Nick Malik wrote a post entitled "Mort and the Economics of Unmaintainable Code" where he espoused the belief that re-writing code can be more economical than writing good, maintainable code in the first place.
Rather than look at "making code maintainable," what if we look at making code free. Why do we need to maintain code? Because code is expensive to write. Therefore, it is currently cheaper to fix it than rewrite it. On the other hand, what if code were cheap, or free? What if it were cheaper to write it than maintain it? Then we would never maintain it. We'd write it from scratch every time.
The post, like others stems from the discussion around Microsoft promoting drag-and-drop controls for Rapid Application Development in .NET.
My concern with this line of thinking is that it assumes that the code only accomplishes one thing: making the application function.
The reality is quite different. The code very often provides much more than pure functionality. Often the code is the only maintained artifact that fully describes the current business process or workflow supported by the application. These days most developers aren't creating complex UML diagrams or relying on elaborate comments. It has been my experience that when requirements and business processes change, the code is the first and last thing to be changed. When looking at most software, rarely do you find supporting documentation and other artifacts that are maintained as well as the code.
Code drives business value far more than most other artifacts and is thus maintained far better than documentation. While this may not be true in every organization, it has been my experience that any organization that finds itself rewriting code will typically rewrite significant parts of their business processes as well.
Given the choice between rewriting a business process and writing maintainable code in the first place, I think it's clear which is the more economical approach.

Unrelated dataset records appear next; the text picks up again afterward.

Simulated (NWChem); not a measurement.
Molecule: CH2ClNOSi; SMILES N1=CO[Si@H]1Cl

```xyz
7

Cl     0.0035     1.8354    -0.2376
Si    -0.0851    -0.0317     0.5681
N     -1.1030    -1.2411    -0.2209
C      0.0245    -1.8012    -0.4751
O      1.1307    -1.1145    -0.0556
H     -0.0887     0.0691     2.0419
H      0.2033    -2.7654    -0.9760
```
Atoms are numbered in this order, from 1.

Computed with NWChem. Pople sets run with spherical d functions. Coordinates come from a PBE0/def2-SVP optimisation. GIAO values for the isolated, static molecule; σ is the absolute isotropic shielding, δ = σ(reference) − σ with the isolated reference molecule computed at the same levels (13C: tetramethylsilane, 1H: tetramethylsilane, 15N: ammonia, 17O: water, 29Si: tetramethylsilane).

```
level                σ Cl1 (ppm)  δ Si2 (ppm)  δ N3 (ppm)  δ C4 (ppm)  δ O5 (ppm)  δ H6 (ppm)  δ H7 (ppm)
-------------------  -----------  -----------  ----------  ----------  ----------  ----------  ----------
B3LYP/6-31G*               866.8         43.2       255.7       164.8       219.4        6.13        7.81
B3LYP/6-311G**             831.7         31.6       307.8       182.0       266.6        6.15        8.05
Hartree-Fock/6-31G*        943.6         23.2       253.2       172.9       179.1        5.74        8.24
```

You make an exceptional point:
>>Often the code is the only maintained artifact that fully describes the current business process or workflow supported by the application.<
You are undeniably right. You have pointed out an assumption that I have, but didn't put in the post: that business process does not live, first and last, in the code. Given the length of my post, I don't know if I'd like to go back and add that tidbit in, but it is important and you are correct for pointing it out.
In the model I'm charged with creating for Microsoft, the business process MUST be described elsewhere, in a tool where the process can be (a) viewed widely, (b) based on shared or mappable ontologies, and (c) 'machine read'. I'm just getting started on this task, but it is an integral part of my committments for the coming year, so rest assured, I WILL deliver it.
If code were not the first and last place for business process... would you still object to the idea of disposable code?